A doubling version — 1 cent, 2 cents, 4 cents, 8 cents — collapses fast. On day 30 alone, you would need to save $5,368,709. By day 50 the daily contribution exceeds the global money supply. Doubling challenges work for a week or two; they are mathematically impossible past day 28.
Social-media “penny challenges” sometimes confuse arithmetic series with exponential growth. The linear 1-cent-per-day-increase plan totals about $668 in a year. Calling it “compound” is wrong — nothing earns interest. The savings are simply an accumulating sum.
Why a penny costs more than a penny
In fiscal year 2023, the US Mint spent 3.07 cents to produce each one-cent coin. The figure has been above one cent every year since 2006. The total annual loss from penny production runs around $100 million, and adding the nickel (10.41 cents per coin in FY2023) pushes the combined loss above $170 million per year.

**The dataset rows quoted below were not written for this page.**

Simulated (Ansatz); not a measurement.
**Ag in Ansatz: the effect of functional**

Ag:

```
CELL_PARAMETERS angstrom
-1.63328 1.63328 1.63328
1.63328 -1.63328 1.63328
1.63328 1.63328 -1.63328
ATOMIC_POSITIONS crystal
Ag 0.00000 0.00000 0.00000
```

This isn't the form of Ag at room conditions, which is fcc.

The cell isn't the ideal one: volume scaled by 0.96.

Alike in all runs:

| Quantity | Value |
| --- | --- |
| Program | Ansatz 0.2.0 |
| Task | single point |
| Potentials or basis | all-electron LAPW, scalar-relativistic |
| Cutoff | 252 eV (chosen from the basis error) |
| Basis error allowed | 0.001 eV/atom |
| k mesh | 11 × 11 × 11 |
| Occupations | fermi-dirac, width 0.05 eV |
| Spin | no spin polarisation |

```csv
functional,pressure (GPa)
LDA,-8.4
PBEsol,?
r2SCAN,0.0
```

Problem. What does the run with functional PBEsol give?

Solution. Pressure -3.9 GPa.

The cost increased mainly because of zinc prices. The modern penny is 97.5% zinc, and zinc trades on global commodity markets like copper. When the metal price rises, the cost of producing the coin rises with it. The Mint cannot raise the price of a penny — the face value is fixed by law.
The pre-1982 copper penny is technically illegal to melt for its metal content under 31 CFR § 82, a rule introduced specifically to prevent arbitrage when the copper value exceeded the face value. Melting carries fines up to $10,000 and five years imprisonment.
The future of the US penny
Canada eliminated its one-cent coin in 2013. Cash transactions north of the border now round to the nearest five cents; card and electronic payments still settle to the exact cent. The Canadian government estimated savings of CAD $11 million per year from removing the coin.
Similar US legislation has been proposed multiple times, most recently in 2023, but has not passed. Surveys consistently find that more than half of Americans support keeping the penny, often citing concerns that rounding would feel like a price increase. Studies of Canadian rounding found the effect was statistically neutral over millions of transactions.
Common pennies-to-dollars mistakes
Most penny-to-dollar errors come from mixing up coin denominations rather than the conversion itself. The dime is physically smaller than the penny but worth ten times more, which catches first-time American currency users off-guard.
- Penny ≠ nickel: a penny is one cent; a nickel is five cents. The nickel is the larger silver-colored coin.
- Dime is the smallest coin: at 17.91 mm it is smaller than the penny (19.05 mm), despite being worth ten times more.
- Half-dollar and dollar coin exist but are rare: both are legal tender. Most vending machines do not accept them.
- Two-cent piece is not a thing today: the US minted a 2-cent coin from 1864 to 1873. It was discontinued. Today there is no fractional-cent coin.
- Mils are not coins: 1/1,000 of a dollar (1/10 of a cent) appears on gas prices and tax rates but is never paid in physical currency.